3 Authorship
3.1 Being an author
We welcome contributions to our course materials. If your contributions become substantial, you may be added as an author. We currently have no hard rule about what constitues sufficient work for an authorship. If you think you should be an author on one of our courses, please get in touch.
We also acknowledge smaller contributions under the Acknowledgements section of the course front page.
3.2 Citation
We use the Citation File Format (CFF) to keep information about authorship in our materials. Although this format is primarily designed for software and data, we adopted it following The Carpentries training community.
Each repository has a CITATION.cff
file, which is used to automatically populate the course front page with citation format and author information.
3.3 Author roles
We use the website
entry to indicate corresponding authors.
Unfortunately, at the present the CFF format schema does not allow adding an author “role” (see here). As a workaround, we use the author alias
entry to record this information.
Although we don’t have a formal ontology for author roles, we propose some roles below (taking inspiration from CRT and DataCite). Some of these roles may be slightly redundant, but they should give enough choice to capture the diversity of contributions to our materials. We may revise this list from time to time.
- Conceptualisation: Contributes original ideas to the course design and content. This includes proposing new topics, suggesting overall structure for the materials and clarifying key concepts.
- Authoring: Writes substantative content by drafting new sections or significantly revising existing materials. This includes research, outlining, and drafting sections in detail.
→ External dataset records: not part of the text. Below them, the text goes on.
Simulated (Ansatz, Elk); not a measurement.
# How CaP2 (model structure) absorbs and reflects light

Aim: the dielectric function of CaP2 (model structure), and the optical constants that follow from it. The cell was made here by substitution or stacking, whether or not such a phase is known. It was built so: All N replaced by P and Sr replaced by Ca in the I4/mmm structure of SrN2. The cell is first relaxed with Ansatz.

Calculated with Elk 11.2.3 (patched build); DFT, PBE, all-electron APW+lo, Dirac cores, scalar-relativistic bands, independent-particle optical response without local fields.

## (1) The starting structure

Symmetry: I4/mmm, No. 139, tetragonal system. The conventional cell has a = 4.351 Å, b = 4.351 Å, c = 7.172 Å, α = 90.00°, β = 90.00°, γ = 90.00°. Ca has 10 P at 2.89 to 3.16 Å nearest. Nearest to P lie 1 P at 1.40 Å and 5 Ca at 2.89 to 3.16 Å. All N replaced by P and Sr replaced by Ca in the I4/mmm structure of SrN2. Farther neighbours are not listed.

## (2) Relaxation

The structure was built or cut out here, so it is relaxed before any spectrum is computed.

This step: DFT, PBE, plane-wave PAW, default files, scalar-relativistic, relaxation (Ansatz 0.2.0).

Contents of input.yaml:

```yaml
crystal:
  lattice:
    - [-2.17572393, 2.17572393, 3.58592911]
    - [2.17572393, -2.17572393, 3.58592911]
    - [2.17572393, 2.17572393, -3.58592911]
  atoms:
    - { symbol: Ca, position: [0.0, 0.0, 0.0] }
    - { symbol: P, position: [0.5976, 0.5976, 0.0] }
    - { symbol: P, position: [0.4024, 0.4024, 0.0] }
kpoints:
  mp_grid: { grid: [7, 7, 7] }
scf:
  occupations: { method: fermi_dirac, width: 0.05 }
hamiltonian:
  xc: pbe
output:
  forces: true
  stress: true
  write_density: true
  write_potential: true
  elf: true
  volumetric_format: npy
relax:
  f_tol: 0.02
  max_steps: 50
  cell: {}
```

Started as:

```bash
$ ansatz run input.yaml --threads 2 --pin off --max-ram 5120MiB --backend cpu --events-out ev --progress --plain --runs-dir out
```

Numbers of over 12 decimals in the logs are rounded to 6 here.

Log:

- Editing: Revises the content to improve clarity, flow and consistency. This includes providing suggestions or directly making changes to improve the quality of the writing.
- Proofreading: Focuses on surface-level corrections. This includes grammar, spelling and formatting errors.
- Data curation: Finds, prepares, and tests datasets for use in demonstrations or exercises. This includes ensuring that the data is suitable for the course content and manageable within the constraints of a live course.
- Coding: Develops code or scripts used in the course. This includes creating examples for teaching or writing scripts that the students use for exercises.
- Software setup: Determines and/or tests software requirements for the course and writes documentation or scripts to recreate the environment. This can be used by the computing officer for setting up training environments and by the participants to recreate the environment on their own computers after the course.
- Scientific review: Domain expert who evaluates the accuracy and completeness of the materials.
- Pedagogical review: Reviews the training materials focusing on pedagogy and teaching effectiveness. Ensures that the learning objectives align with the content and exercises and are suitable for the target audience.
- Project coordination: Oversees the writing project, ensuring timelines, roles, and objectives are met.
If these feel limiting, it may be worth also looking at the list given on the All Contributors project.